3.0 out of 5 stars
Life After Life, Aug 19 2009
Marie Corelli published "The Soul of Lilith" in 1892, her sixth novel in just seven years. This novel fits in well with her Heliobas stories, though he is not a character here. There are many similarities, including the main character, El-Rāmi Zarānos, who plays the role of the man who needs proof, taking the role that Theos Alwyn played in "Ardath". Many of the speeches made by both sides of the question could easily fit in either book as well. One key difference is that unlike Theos Alwyn, El-Rāmi refuses to accept anything on faith until there is a tragic event. Overall this book lacks the wonderfully imaginative second section, but it does contain some interesting points which prevent it from becoming completely redundant.
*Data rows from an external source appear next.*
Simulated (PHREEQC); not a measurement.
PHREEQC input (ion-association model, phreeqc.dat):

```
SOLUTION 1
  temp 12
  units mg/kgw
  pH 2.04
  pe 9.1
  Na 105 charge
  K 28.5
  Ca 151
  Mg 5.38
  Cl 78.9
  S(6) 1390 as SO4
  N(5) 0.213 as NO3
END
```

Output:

The novel opens with the introduction of El-Rāmi who has arrived during a production of "Hamlet". El-Rāmi is at the height of his strength at this time, as he pursues the course of science. He demonstrated his ability to logically deduce future events when he tells Sir Frederick Vaughan that he will be introduced to a Miss Idina Chester before the evening is out and that he will propose to her within a month and that they will be married. El-Rāmi is a man from the Orient, though in the days in which this novel was written, the Orient referred to the near East and North Africa, and not the far East as it does today. Along with El-Rāmi , there is his brother Féraz, an older woman Zaroba, and the body of Lilith, which El-Rāmi has kept alive through an elixir he has created scientifically. El-Rāmi is able to talk with the spirit of Lilith through the body he has kept alive. Lilith died when she was 12-years old, but the body has aged and is now that of a young woman. The exploration of the divide between the physical and spiritual world is a common theme in Corelli's works, but the use of a being on the edge between the two is a new twist from the territory she has covered before. The first volume shows us the dominance that El-Rāmi has over all the character's lives, and it ends with a visit from a monk from Cyprus who plays the role of the all-knowing man of faith, similar to that of Heliobas in some of Corelli's other stories. El-Rāmi is on the verge of showing the monk his great experiment with Lilith at the close of the volume.
Volume two picks up where one left off, with the monk witnessing El-Rāmi's work, though he was already well aware of it. As is often the case with this type of character in Corelli's books, he provides warnings and clues to the future which the reader picks up on, but of course El-Rāmi is by no means convinced of their validity. In particular the "Master" tells El-Rāmi that Love will be the force which releases her soul which he has chained through his scientific means, and he warns El-Rāmi that he is on the verge of darkness. Even when the monk helps El-Rāmi see a Messenger of God, El-Rāmi decides it was a trick, though initially it does cause him to lose consciousness. Much of the rest of the volume deals with El-Rāmi allowing Féraz to experience the real world from which he has sheltered him for so long. Féraz takes a different course than El-Rāmi though, as the horrible behavior of the people he meets reinforces his faith and his character. Also in this volume is much more detail about the scientist Kremlin and his experiments which El-Rāmi is helping him. The tragedy at the end of Kremlin's experiment foreshadows that at the end of El-Rāmi's in volume three. The volume ends with El-Rāmi alone with Lilith on the verge of admitting his feelings.
Volume three opens with Lilith telling El-Rāmi to wait. He does so for a while, but eventually he has to force the issue, he cannot wait any longer. When forced to choose between the beautiful spirit and her beautiful body, he is unable to let the body go. The story has a tragic end for El-Rāmi in one way, though in some ways he is freed from his doubt in the end, and perhaps his final days were the happiest he had ever known. Féraz is able to survive quite well, and finds the life he needed to have with the monks on Cyprus.
This book does have some new ideas and new twists in it, but it is a bit too similar to her previous works "A Romance of Two Worlds", and "Ardath" for me to give it a higher rating. Thus far Corelli has only shown a couple of types of works, those which deal with the conflict between faith and science, which to some extent one can add "Thelma" to this and the works already mentioned; and then there are those works which deal with the idea of vengeance for which she wrote "Vendetta!" and "Wormwood". It is the spiritual men from the East who she favors in her novels, and European societies are viewed as decadent, though there are a few good people caught up in the decadence.